Kozhemyako's Khartia battalion is one of these volunteer units, on steroids.

Outside Kharkiv, new recruits are training in lush, green fields dotted with white flowers.

Igor Cornet, who spent nearly two decades in the Ukrainian military, is teaching the recruits how to attack a dug-in enemy position. He retired from the military as a lieutenant colonel before going back to college to study agriculture and eventually working with Kozhemyako at Agrotrade.

"Infantry is infantry!" he says with pride. And his job is to turn a collection of civilians into a light infantry battalion. Some of the men are in their teens, others are pushing 50. They are carpenters, factory workers and mechanics, among other things. Cornet says he even has one economist whom he's training to fight. Most come from the Kharkiv region. Some are from areas currently occupied by the Russians.

"We don't win the war without infantry," Cornet declares. "When the soldiers stay here and say, 'I take this area!' we can say, 'yes, we take this.'"

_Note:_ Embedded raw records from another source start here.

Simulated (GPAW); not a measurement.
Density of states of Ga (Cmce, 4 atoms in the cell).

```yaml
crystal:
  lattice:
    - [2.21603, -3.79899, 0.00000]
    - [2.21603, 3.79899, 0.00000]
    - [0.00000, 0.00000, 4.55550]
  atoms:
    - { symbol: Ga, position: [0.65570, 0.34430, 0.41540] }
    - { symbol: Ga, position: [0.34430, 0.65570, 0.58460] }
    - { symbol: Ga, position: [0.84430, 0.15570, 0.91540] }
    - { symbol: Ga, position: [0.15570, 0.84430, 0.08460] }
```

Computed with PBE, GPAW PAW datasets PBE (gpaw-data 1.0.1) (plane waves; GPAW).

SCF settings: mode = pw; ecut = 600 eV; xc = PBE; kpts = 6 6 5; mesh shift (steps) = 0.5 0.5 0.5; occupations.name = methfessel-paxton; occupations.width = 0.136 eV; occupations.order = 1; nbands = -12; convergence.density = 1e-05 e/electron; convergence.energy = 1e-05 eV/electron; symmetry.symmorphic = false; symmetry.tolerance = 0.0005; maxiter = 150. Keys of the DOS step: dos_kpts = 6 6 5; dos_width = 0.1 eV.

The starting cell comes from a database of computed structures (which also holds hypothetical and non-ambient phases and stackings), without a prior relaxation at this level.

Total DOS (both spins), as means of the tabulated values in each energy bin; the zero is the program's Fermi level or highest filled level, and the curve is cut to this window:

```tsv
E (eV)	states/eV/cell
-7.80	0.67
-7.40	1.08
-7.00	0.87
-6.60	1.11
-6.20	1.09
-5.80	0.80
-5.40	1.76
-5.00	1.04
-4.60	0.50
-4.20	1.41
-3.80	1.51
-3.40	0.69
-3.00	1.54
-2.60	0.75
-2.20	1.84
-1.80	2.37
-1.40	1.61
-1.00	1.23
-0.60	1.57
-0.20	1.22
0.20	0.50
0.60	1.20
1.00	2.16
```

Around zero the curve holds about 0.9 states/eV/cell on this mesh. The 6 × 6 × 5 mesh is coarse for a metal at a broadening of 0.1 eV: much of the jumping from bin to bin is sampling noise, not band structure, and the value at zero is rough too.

You can bomb a place as much as you want, he says, but until you can send foot soldiers into the streets, you cannot truly control it.

The recruits are issued body armor, helmets and AK-47s. They use surveillance drones to monitor the battlefield. The unit has its own vehicles, all paid for by Kozhemyako and several other wealthy business people from Kharkiv.

After basic training, anyone who doesn't want to go to the front can quit and go back to their previous life. But that rarely happens, Cornet says, and the strength of these fighters is their motivation.

Before the invasion, 36-year-old Sergei Dubinski was a farmer. He grew wheat, sunflowers and garlic. Now he's going to fight on the front lines. He says he's not afraid of getting killed.

"I have a wife and I have a child," Dubinski says. "I want to be able to protect them. I want to be able to protect my country. So that we are able to do the things we did before the war."

If he doesn't step up to fight against the invasion, "Who else is going to protect us?"

Kozhemyako notes that territorial defense units such as his are only authorized under a special martial law.

"This is a special law for the wartime. As soon as the wartime is finished, we are again civilians," he says. His infantrymen can go back to growing wheat and building houses.

Kozhemyako predicts that this could be a long war. But once it's over, he says, he'll go back to being the jet-setting CEO."